> Usually, you still have the “server is selectively lying” problem; unless the users are talking to each other, how do the consensus rules help with this?
If you're submitting txs to a node that doesn't communicate to the mainnet (they're isolated from it) then any txs that go to it would be void. You could just use that Eth on the proper mainnet as it wouldn't be on the chain. If the node decided to then come onto the mainnet it's chain would be vetoed by the other nodes states and would fork back onto the main chain. Ethereal has Byzantine-Fault Tolerance up to 50% and you don't gain anything by running an isolated node to try trick people.
That's not the only way to lie. You could, for example, lie that a transaction that doesn't exist has gone through – say, in a cross-chain “currency exchange”. Or perform a double-spend attack. Or many other things, because the Byzantine fault tolerance doesn't apply in this case.
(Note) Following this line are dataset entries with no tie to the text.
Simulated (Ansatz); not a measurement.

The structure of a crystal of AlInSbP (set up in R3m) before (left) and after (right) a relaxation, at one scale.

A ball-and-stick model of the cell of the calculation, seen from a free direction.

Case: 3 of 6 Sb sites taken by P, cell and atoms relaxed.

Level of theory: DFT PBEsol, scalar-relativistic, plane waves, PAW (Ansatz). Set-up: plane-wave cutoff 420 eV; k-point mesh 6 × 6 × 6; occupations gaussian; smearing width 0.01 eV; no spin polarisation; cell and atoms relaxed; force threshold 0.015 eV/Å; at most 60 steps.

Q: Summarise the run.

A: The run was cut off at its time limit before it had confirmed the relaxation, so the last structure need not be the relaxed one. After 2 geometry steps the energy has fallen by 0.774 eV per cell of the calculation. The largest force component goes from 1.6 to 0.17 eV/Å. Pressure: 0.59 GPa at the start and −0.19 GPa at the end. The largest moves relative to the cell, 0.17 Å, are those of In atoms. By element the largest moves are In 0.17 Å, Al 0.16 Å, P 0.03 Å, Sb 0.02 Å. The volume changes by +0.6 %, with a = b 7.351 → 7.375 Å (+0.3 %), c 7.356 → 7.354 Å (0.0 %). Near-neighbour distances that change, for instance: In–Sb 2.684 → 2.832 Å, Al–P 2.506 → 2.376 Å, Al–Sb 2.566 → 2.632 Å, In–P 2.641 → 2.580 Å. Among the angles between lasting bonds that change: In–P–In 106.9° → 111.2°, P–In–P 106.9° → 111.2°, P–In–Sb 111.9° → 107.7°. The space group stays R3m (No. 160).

If you're submitting txs to a node that doesn't communicate to the mainnet (they're isolated from it) then any txs that go to it would be void. You could just use that Eth on the proper mainnet as it wouldn't be on the chain. If the node decided to then come onto the mainnet it's chain would be vetoed by the other nodes states and would fork back onto the main chain. Ethereal has Byzantine-Fault Tolerance up to 50% and you don't gain anything by running an isolated node to try trick people.